2 · Infrastructure as Code, container & deploy

The whole environment is declarative: one terraform apply creates the network, load balancer, container service, database and cache. Nothing is clicked in a console, so the environment is reproducible and drift is detectable (see the IaC drift demo).

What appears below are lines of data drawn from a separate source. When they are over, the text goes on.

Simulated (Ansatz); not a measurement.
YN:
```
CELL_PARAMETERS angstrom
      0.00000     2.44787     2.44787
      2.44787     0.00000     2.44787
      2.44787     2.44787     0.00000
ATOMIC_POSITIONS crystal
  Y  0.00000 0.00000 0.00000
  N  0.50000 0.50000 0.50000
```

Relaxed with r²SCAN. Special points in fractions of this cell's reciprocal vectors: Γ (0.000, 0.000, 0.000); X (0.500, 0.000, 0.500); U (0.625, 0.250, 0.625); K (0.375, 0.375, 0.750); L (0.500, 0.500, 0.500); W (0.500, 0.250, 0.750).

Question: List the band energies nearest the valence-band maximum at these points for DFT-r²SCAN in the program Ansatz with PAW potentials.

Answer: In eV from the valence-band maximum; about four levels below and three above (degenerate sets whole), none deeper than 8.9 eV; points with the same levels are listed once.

main.tf — network, load balancer & autoscaling app service (Terraform / AWS)

terraform {
  required_version = ">= 1.6.0"
  required_providers {
    aws = { source = "hashicorp/aws", version = "~> 5.40" }
  }
  backend "s3" {                 # remote state => team-safe, lockable
    bucket = "photoshare-tfstate"
    key    = "prod/terraform.tfstate"
    region = "eu-west-1"
    dynamodb_table = "tf-locks"  # state locking prevents concurrent applies
  }
}

provider "aws" { region = "eu-west-1" }

# --- networking: one VPC, public + private subnets in 2 AZs ----------
module "vpc" {
  source             = "terraform-aws-modules/vpc/aws"
  version            = "~> 5.8"
  name               = "photoshare"
  cidr               = "10.0.0.0/16"
  azs                = ["eu-west-1a", "eu-west-1b"]
  public_subnets     = ["10.0.0.0/24",  "10.0.1.0/24"]   # ALB lives here
  private_subnets    = ["10.0.10.0/24", "10.0.11.0/24"]  # app + data here
  enable_nat_gateway = true
  single_nat_gateway = false   # one NAT per AZ => no cross-AZ SPOF
}

# --- L7 load balancer across both public subnets --------------------
resource "aws_lb" "app" {
  name               = "photoshare-alb"
  load_balancer_type = "application"
  subnets            = module.vpc.public_subnets
  security_groups    = [aws_security_group.alb.id]
}

resource "aws_lb_target_group" "app" {
  name        = "photoshare-tg"
  port        = 8080
  protocol    = "HTTP"
  vpc_id      = module.vpc.vpc_id
  target_type = "ip"
  health_check {
    path                = "/healthz"
    healthy_threshold   = 2
    unhealthy_threshold = 3
    interval            = 15
    timeout             = 5
  }
}

# --- stateless container service (ECS Fargate) ----------------------
resource "aws_ecs_service" "app" {
  name            = "photoshare"
  cluster         = aws_ecs_cluster.main.id
  task_definition = aws_ecs_task_definition.app.arn
  desired_count   = 4                 # baseline; autoscaler overrides
  launch_type     = "FARGATE"

  network_configuration {
    subnets         = module.vpc.private_subnets
    security_groups = [aws_security_group.app.id]
  }
  load_balancer {
    target_group_arn = aws_lb_target_group.app.arn
    container_name   = "web"
    container_port   = 8080
  }
  # spread tasks across AZs so one AZ loss never drops >50% capacity
  placement_constraints { type = "spread"  field = "attribute:ecs.availability-zone" }
}

# --- managed data tier: Multi-AZ Postgres + Redis + S3 --------------
resource "aws_db_instance" "pg" {
  identifier              = "photoshare-pg"
  engine                  = "postgres"
  engine_version          = "16.3"
  instance_class          = "db.r6g.large"
  allocated_storage       = 100
  multi_az                = true       # synchronous standby in AZ-b
  storage_encrypted       = true
  backup_retention_period = 7
  deletion_protection     = true
}

resource "aws_elasticache_replication_group" "redis" {
  replication_group_id       = "photoshare-redis"
  node_type                  = "cache.r6g.large"
  num_cache_clusters         = 2       # primary + replica, 2 AZs
  automatic_failover_enabled = true
}

resource "aws_s3_bucket" "uploads" {
  bucket = "photoshare-user-uploads"
}
resource "aws_s3_bucket_versioning" "uploads" {
  bucket = aws_s3_bucket.uploads.id
  versioning_configuration { status = "Enabled" }
}

The app itself is packaged as a small, layer-cached container image. A multi-stage build keeps the runtime image tiny (no compiler, no build deps) — the density win you measured in the VM-vs-container demo.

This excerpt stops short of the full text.